DM Haight


Excellent execution is difficult. The Giver realized that 30 minutes in. But what is so disappointing about the execution of that film, is that it didn’t have to fail. They created a cookie cutter world. It was “perfect” in every good and bad sense the word may imply. The first quarter of the movie was like watching an episode of Andy Griffith. Softer lighting, no contrasts, no urgency, no emotional connection. The cinematography in those first few moments were pure genius. It was like watching the perfect world through the lens of the 1950s perspective. What was delivered was expected, cheery, with little to no consequences. We have a hero, a hero’s girl, and a hero’s buddy. The buddy even has that annoying quality all sidekicks had in the 50s.
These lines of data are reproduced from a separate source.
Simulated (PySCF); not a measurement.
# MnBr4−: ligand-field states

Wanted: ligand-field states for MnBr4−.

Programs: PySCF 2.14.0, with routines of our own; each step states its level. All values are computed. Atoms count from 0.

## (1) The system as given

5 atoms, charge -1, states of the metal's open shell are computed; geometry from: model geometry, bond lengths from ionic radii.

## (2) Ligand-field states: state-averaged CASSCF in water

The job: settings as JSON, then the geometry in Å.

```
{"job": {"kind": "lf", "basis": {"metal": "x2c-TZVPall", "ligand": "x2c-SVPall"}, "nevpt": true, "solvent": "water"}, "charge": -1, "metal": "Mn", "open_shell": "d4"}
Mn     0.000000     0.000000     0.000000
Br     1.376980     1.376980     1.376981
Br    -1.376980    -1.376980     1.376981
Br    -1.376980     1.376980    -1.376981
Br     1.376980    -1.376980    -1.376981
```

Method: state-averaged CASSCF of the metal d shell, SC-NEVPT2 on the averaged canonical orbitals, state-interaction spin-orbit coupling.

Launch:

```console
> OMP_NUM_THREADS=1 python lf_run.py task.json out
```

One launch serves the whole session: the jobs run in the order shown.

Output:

It was such a claustrophobic, paint by colors, black and white display that I began to think the filmmakers must be geniuses. Soon they were going to reveal a truth, a vibrancy that no one else could see, only the Receiver. But that doesn’t happen when the color is turned back on. Phillip Noyce, director of this picture, with his cinematographer, Ross Emery, should both be ashamed for giving the fans a film as drab and null of any emotion like The Giver is. I have seen a lot of really bad movies. I can usually stomach ones that just can’t muster up the ability to be good. The ones that frustrate me are the ones that refuse to be bold, like The Giver.

The Giver is about a Utopian society in the aftermath of a supposed social apocalypse. This has left the few in power to restrict any rash emotion in their subjects. Essentially everyone is blissful, lacking character, and ignorant of any past. The idealic world for any leader. Almost too easy to explain. You could go with roughly a sentence to explain it and get on with the rest of the plot. But that would be too simple. And let me be the first to say, the actors, the story—they’re all fantastic. The writing has definitely been cut up and “fixed” to the point where the soul of the film was cut out. When Meryl Streep is constricted and powerless, and not because her role demands it, then you have an issue with your film.

On a positive note, Jeff Bridges was engaging and sage-like, as are many of his roles as of late. His hermit aura throughout the film makes his frequent walks through the community bizarre and unnatural. What Noyce seems to have neglected was the fact that an outsider who resides on the border of a society will not often venture back into that society. Knowing all that the Giver knows, how could he walk among the ignorant and not try to enlighten them? Could he be so emotionally strong that he doesn’t need to help them; so sadistic that he could watch them all behave like a 50s sitcom; does he find them humorous? No, it’s poor direction and a lack of true vision. The film’s star, Brenton Thwaites, has his own charm that is apparently squandered. His frenetic pace after his enlightenment is reminiscent of a curious child running around. He’s pure joy. You can see it in his eyes. That untarnished joy of curiosity builds and builds, leading to an unknown that we desperately want to traverse. And then we get the mother of let downs when that build leads to an awkward romance between two actors that have no time to build proper chemistry.

It’s not Odeya Rush’s fault. She was charismatic and had her own brand of curiosity that mirrored that of Thwaites’. She has the tools to make the role of Fiona special, to make the romance between Fiona and Jonas unique and earthshaking. But she and Thwaites aren’t given the direction to do it. Instead we watch as they go through the motions of standard romance, sparkless and unremarkable. It’s a comment on the film as a whole—sparkless and unremarkable.

What should have been a film that harkened back to Orwellian dystopias, was instead another drop into the pool of uninspired teen drivel. There have only been a few other films that have had so much potential only to squander it in hopes of pandering to the masses of middle and high schoolers. What we receive with The Giver is far from enlightening. Its pops of joy and excitement, stamped out by cliché and mundane directing and photography. It should have been an awakening for the greater heights of the teen dystopian genre, instead it fell between the cracks of what was and what could have been.